What has four legs and runs on biofuel?

I just paid 80 cents for a not very big apple at the supermarket. A bag of four apples was $3.20. I’m eating one now while staring at that dumb, useless, flowering crab-apple tree we planted in the side yard four years ago. What were we thinking about? Flowering crab apples? If we had planted a real apple tree four years ago, I could be eating them right now. Somebody, please, smack me. Real apple trees have beautiful flowers just like crab apples. Real apple trees cost the same. Real apple trees have ... apples.

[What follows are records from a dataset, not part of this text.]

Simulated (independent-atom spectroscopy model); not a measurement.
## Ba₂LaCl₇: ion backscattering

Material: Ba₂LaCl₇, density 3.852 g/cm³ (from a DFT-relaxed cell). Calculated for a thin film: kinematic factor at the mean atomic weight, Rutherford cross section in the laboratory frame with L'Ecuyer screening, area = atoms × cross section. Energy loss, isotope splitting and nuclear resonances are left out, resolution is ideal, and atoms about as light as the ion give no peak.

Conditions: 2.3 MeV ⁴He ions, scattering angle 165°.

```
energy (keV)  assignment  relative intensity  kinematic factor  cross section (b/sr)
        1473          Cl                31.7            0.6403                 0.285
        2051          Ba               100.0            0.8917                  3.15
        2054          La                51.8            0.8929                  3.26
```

It’s too late to plant apple trees now, I’ll have to wait until next spring. By then apples will probably be $2 apiece. You’d think they were watering them with oil – in a sense, they are. How much gas does it take to get an apple from my yard to my mouth? None. Store-bought apples come by truck, sometimes from a long way away. Like everyone else, I’m trying to learn how to live with the high price of energy. I bought a bunch of those curly-cue light bulbs that use 75 percent less energy. It took a while, but, finally, every bulb in my house has been changed. The day I screwed in the last bulb, they raised my electric rates. So my big savings turned out to be zero. If we hadn’t changed them, we’d be in the hole.
I got some gas for the lawnmower. Eight gallons, $32. I’m going to let nature take back much of my lawn this year and just mow the most obvious parts. I don’t know what I’ve been thinking about, I like almost everything else Mother Nature does – the mountains, the valleys, Grand Canyon and the Grand Tetons, why do I think she wouldn’t do a wonderful job in my back yard? Cheap gas must have made me crazy enough to think I knew more about landscaping than she did.
Sue and I had been planning a trip to Amish country in Lancaster County, Pa. – go back in time and see what it’s like to live without all the modern conveniences, but we canceled the trip. It would waste too much gas. Then it hit me that as oil prices keep going up, the people who will be least affected by it will be the Amish who, by and large, live off the oil grid. It wasn’t that long ago – 100 years or so – that everyone lived like the Amish. Most people grew their own food; only the very rich had cars; the rest of us got around on horses or horse-powered vehicles. Phones were rare and there was no such thing as television or radio. It’s hard to believe, but the Amish didn’t start to look quaint until very recently, between WWI and WWII. There are people alive today who lived that way not because they were Amish, but because almost everyone lived that way. And with the price of gas, they may be around to see everyone live that way again.
Remember, horses run on biofuel and they produce fertilizer. And what kid wouldn’t want to ride a horse to school? Instead of listening to them whine from the time they’re 13 until the time they get a driver’s license, get them a horse. The opportunity for getting in trouble is much less on a horse than in a car. They can’t invite all their friends to ride with them on a horse – one at most. And there’s no back seat to get in trouble in. It would teach them responsibility. If they forget to feed their ride, you won’t have to ground them, they’ll have done it to themselves. Maybe expensive oil will change all our lives for the better. After all, we’ve all heard of “horse sense.” Who’s heard of “oil sense”?